In embedded projects with several peripherals, a blocking peripheral call or unexpected software state may cause the program to freeze. The watchdog provides a basic recovery mechanism by resetting the system if the main loop stops running correctly.

Important Note About Long Delays

The splash screen currently uses a delay at startup. If the delay duration becomes longer than the watchdog timeout, the watchdog may reset the MCU before the main loop starts.

For long startup delays, either keep the delay shorter than the watchdog timeout or refresh the watchdog during the delay.

Example:

for (uint8_t i = 0; i < 5; i++) {
    HAL_IWDG_Refresh(&hiwdg);
    HAL_Delay(1000);
}

This keeps the watchdog alive during a 5-second splash screen.

Watchdog Design Recommendation

The watchdog should not be refreshed inside every low-level driver function. It is usually better to refresh it from the main control loop or from a reliable scheduler task. This makes the watchdog more meaningful, because it confirms that the main application flow is still running.

In this project, refreshing the watchdog in the main loop is acceptable because the program structure is simple and menu-driven.


OLED Display

The OLED display is driven over I2C using an SSD1306 driver.

It is used for:

  • Splash screen
  • Main menu
  • Waveform selection
  • Frequency setting
  • Duty cycle setting
  • About page
  • Output warning messages

Pin Configuration

Adjust the exact pins according to your STM32CubeMX configuration and main.h labels.
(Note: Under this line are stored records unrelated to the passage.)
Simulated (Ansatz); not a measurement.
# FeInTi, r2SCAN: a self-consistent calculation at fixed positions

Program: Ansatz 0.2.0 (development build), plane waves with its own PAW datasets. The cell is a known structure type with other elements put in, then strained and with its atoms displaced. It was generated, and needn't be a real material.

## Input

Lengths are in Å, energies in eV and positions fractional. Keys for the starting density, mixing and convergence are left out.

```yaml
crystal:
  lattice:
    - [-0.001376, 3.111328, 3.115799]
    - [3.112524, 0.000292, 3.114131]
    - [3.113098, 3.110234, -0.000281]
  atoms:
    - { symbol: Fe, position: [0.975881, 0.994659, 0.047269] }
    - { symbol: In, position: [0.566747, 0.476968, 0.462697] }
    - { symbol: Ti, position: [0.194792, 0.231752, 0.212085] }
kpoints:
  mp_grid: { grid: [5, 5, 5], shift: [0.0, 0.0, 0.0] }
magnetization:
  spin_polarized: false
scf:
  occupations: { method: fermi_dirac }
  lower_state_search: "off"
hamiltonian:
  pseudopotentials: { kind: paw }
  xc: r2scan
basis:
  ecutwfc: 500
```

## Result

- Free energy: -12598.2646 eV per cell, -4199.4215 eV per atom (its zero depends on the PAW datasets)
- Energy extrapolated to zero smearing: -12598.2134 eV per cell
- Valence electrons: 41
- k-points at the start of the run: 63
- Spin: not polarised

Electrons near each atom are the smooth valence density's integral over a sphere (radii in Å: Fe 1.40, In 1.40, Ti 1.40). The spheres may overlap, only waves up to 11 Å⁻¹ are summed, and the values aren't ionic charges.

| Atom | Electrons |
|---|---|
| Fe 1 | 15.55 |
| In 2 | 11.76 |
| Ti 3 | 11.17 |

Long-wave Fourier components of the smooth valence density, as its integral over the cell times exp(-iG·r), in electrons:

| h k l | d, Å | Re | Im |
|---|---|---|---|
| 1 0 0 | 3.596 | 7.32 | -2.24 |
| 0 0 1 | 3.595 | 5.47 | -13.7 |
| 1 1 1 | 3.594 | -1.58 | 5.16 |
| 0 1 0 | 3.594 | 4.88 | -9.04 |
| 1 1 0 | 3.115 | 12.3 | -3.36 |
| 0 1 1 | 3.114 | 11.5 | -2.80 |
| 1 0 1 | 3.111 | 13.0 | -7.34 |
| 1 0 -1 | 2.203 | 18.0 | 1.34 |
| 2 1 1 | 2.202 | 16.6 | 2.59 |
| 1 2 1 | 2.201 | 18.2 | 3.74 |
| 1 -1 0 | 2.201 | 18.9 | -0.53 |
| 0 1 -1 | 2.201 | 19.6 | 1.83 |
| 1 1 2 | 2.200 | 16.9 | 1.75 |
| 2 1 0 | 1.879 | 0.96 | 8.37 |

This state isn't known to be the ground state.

Function STM32 Function / Label Description
DAC Output PA4 / DAC_OUT1 Analog sine and triangle output
PWM Output TIM4_CH1 Square wave PWM output
OLED SCL I2C1_SCL OLED clock line
OLED SDA I2C1_SDA OLED data line
MENU Button MENU_BUTTON_Pin Menu navigation / increment
SELECT Button select_Pin Enter / back
ON/OFF Button ONOFF_BUTTON_Pin Output toggle / decrement
GND GND Common ground

Button wiring in this project uses pull-up logic:

Pressed  = GPIO_PIN_RESET
Released = GPIO_PIN_SET

This means each button should be connected between the GPIO pin and GND when internal pull-up is enabled.


Menu Flow

Main Menu
│
├── Set Waveform
│   ├── Square PWM
│   ├── Sine DAC
│   └── Triangle DAC
│
├── Set Frequency
│   ├── PWM frequency range
│   └── DAC waveform frequency range
│
├── Set DutyCycle
│   └── Only available in PWM mode
│
└── About
    ├── Current status
    ├── Output type information
    └── Button controls

The waveform, frequency, and duty cycle cannot be changed while the output is active. The output must be stopped first.


Frequency Ranges

PWM Mode

#define PWM_FREQUENCY_MAX_HZ   100000U
#define PWM_FREQUENCY_STEP_HZ  100U

PWM frequency range:

1 Hz to 100 kHz

DAC Modes

#define DAC_WAVEFORM_MAX_FREQUENCY_HZ 10000U
#define DAC_FREQUENCY_STEP_HZ         10U

DAC waveform frequency range:

1 Hz to 10 kHz

The DAC frequency range is intentionally lower because DAC waveform generation depends on sample count and timer update rate.


Important Formulas

General STM32 Timer PWM Frequency Formula

For a timer configured in up-counting mode:

PWM frequency = Timer clock / ((PSC + 1) × (ARR + 1))

Where:

  • PSC is the timer prescaler
  • ARR is the auto-reload register
  • Timer clock is the input clock of the timer

In this project, TIM4 is configured so that the timer counter clock is approximately 1 MHz.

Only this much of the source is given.